Updates to DiskDigger and FileSystemAnalyzer, October 2023

Usually I post updates about DiskDigger on its own website, but my most recent round of updates merits a slight technical digression.

Previous versions of DiskDigger and FileSystemAnalyzer have already had basic support for 4K-native disk drives, i.e. drives that have 4 KiB sectors instead of the usual 512 bytes. However, only recently have I been able to test this support more thoroughly, fixing a few bugs along the way. 4K-native drives have been around for a while, and in fact most modern drives already use 4K sectors natively under the hood, but simply emulate 512-byte sectors to the outside world. However, increasingly we’re seeing more drives that no longer emulate 512-byte sectors (exposing the native 4K sectors to the operating system), as well as users who are opting to reconfigure the firmware of their drive to use 4K sectors instead of 512-byte emulation. DiskDigger and FileSystemAnalyzer can now handle all of these cases when mounting and searching file systems that might be present on such disks (FAT, NTFS, ext4, etc).

I did most of my testing and experimenting using a real 4Kn drive, but some testing I did with emulated disk images. Here is how you can configure qemu to treat a disk image as a 4Kn drive:

qemu-system-x86_64.exe -machine q35 -m 8G -boot d -cdrom "linux.iso" -drive file=mydisk.vdi,if=none,format=vdi,id=D24 -device nvme,drive=D24,serial=1234,logical_block_size=4096,physical_block_size=4096

The above example boots qemu from an ISO file, which can be a Linux live DVD, and makes the hard disk become a NVMe device, which allows us to configure its physical and logical block size, which we set to 4096. Linux should detect this NVMe device automatically, which will then let you create partitions and file systems on it for experimentation.

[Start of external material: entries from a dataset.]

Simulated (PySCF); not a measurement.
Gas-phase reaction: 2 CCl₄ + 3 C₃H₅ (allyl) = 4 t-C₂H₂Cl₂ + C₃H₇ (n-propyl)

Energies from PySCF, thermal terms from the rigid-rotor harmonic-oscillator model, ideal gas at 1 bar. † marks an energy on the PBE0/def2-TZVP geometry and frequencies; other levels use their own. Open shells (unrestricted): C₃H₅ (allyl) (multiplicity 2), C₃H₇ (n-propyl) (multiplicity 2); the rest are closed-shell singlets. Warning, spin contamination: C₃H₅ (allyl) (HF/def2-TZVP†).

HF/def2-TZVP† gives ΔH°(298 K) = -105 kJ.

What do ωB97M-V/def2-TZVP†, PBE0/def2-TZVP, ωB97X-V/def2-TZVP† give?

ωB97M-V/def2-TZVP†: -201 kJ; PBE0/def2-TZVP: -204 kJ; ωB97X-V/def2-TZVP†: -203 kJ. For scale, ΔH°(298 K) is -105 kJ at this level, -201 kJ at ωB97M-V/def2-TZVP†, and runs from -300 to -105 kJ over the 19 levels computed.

The other interesting update has to do with ancient retro file systems that are supported by FileSystemAnalyzer (and by extension DiskDigger). By coincidence, I’ve been contacted by multiple people in a short span of time regarding recovering data from Xenix file systems which they’ve saved as binary disk images. One image is from an Intel System 320 Multibus System owned by Herb Johnson of retrotechnology.com, and another is from an owner of an Altos 586 system in New Zealand.

image

Each of these images used a slightly different version of the Xenix file system, each of which use a different structure for their superblock (and each of which is different from the Xenix/SysV support that’s built into the current version of the Linux kernel). This took a bit of effort to reverse-engineer, but ultimately wasn’t too difficult to crack and integrate into FileSystemAnalyzer. The nice thing about dealing with very old data formats is that they’re usually very simple, not to say primitive. Best of all, these Xenix images contain C header files that actually describe their own filesystem structure (can I call them eigenheaders?), which I was able to use for refining and solidifying support for these file systems.

image

I even learned something else that was new to me: in addition to little-endian and big-endian byte orders, there’s also something called “middle-endian” or “PDP-11-endian”, where 16-bit values are stored in native little-endian order, but 32-bit long integers are composed of two 16-bit words in big-endian order (while the numbers in both 16-bit halves are still little-endian). This was the encoding used by the PDP-11 system, and apparently also by the Altos 586 system which was running this version of Xenix. All of these variations are now supported in FileSystemAnalyzer.